The wonder that is the IPO was designed to bring in equity to fund growth, as well as establish an efficient market for the company’s shares.

In this case, it is often said that IPOs are best for companies that are large or have retained rapid growth. This is mostly because companies that don’t meet the growth criteria will not attract sufficient interest to maintain a strong valuation.

According to Glenn Solomon, partner at GGV Capital, banker’s generally expect businesses who have hit the $100m (£63.86m) mark to consider going public – and only then.

But it seems that everything should really revolve around predictability and visibility.

“As a junior banker at Goldman Sachs in the early 1990’s, we were weaned on the conventional wisdom that growth companies were ready to go public when they reached $100m in annualised revenue and had at least two quarters of profitability under their belts,” he explained.

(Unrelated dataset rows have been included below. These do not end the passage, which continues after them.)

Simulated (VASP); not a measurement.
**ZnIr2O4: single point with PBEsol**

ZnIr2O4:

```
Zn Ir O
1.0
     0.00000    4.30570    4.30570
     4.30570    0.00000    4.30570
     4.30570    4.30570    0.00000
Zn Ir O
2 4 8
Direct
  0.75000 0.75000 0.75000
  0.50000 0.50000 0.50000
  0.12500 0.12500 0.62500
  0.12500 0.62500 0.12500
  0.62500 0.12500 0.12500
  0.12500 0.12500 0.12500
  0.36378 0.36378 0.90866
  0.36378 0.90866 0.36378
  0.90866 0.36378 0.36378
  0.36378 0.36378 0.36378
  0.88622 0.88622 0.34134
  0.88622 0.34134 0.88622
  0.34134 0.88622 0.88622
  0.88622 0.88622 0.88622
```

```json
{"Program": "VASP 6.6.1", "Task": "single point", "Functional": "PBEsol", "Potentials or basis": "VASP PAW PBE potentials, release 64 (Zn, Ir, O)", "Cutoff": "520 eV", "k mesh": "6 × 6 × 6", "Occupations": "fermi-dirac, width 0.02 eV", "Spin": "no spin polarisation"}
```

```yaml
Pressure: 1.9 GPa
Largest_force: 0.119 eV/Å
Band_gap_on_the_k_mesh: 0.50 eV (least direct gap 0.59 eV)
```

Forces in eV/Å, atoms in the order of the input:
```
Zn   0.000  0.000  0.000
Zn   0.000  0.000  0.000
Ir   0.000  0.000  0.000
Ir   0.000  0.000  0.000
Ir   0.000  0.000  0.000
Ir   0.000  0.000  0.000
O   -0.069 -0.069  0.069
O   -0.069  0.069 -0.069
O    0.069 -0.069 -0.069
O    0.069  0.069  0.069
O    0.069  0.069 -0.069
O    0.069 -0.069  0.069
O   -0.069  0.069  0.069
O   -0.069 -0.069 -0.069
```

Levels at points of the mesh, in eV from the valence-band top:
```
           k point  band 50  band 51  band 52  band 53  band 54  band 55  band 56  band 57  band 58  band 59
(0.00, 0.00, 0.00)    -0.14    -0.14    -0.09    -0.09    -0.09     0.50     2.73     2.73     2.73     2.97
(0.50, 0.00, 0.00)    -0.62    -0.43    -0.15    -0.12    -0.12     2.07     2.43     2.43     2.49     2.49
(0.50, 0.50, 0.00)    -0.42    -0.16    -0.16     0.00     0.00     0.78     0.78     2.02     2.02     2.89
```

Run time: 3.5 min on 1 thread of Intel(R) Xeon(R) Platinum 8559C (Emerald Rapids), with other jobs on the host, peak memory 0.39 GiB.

“This theory was based on the idea that a company must be large enough to both: (a) withstand competitive pressures and (b) earn a large enough market value to enable the company to sell enough stock to institutional buyers in its IPO, without suffering massive dilution in the process.”

Controversially, however, he suggests that “this theory makes no sense, despite the fact that many bankers and VCs still cling to it like religion.”

“If your business is $50m (£31.93m) in revenue but you know with high precision what next quarter, or even next year, is going to look like, you pass the test,” said Soloman. “On the other hand, even if your business is $200m (£127.71m) in revenue, and you can’t reliably predict what’s around the corner, watch out.

“The stakes are high — take the time you need to ensure that you have built predictability into your company before your IPO.”

However, there are a few requirements:

  • The expected market value of the securities must be at least £700,000 in the case of shares and depositary receipts; and
  • The securities must be freely transferable.

2. Pre-IPO preparation 

Generally, businesses begin preparing for an IPO well in advance. This can typically take four to six months, but has been known to last longer.

In an EY study, ‘Measures that Matter’, it found that for 95 per cent of investors, the most important non-financial performance measure in their decision making “is the quality of management credibility and experience.”

The company’s management team are essential as they need to explain the business, their strategy and are believed to be a key metric in seizing up a company’s ability to retain and recruit top talent in senior roles.

A business plan also needs to be set up, setting out your products, markets and growth objectives. Essentially, you need a clear vision of future performance. This will help you find out whether your customer base is unsuitable for an IPO.

You also need to be able to show investors consistent top and bottom line growth, as well as a solid balance sheet.

And how do you plan to raise funds? This can often take the form of:

  • Raising additional capital by issuing new shares to exiting shareholders;
  • For existing shareholders to sell their shares to other existing or new shareholders (In this case you need to know the likely quantum early on); or
  • All of the above.

And if your company raised new capital, what will it be used for? Generally, new capital is used for expansion plans or to pay off debt.

In addition, you will need to start making preparations for your future sponsor’s written confirmation to the UKLA that all proper financials controls are in place.

In many cases, companies take this as their chance to reorganise the group. After all, “change may be necessary to optimise a group’s tax position, or to remove businesses or assets that are nor part of the group to be floated”, says the London Stock Exchange. 

But that’s not all, many companies also start reviewing the amount of equity owned by their top executives and employees and a crucial thought for any firm is what to do with controlling shareholders after the IPO has taken place.

It is also at this point when you decide whether you want a premium listing or standard listing, as well as whether being listed on AIM might be a better option for you.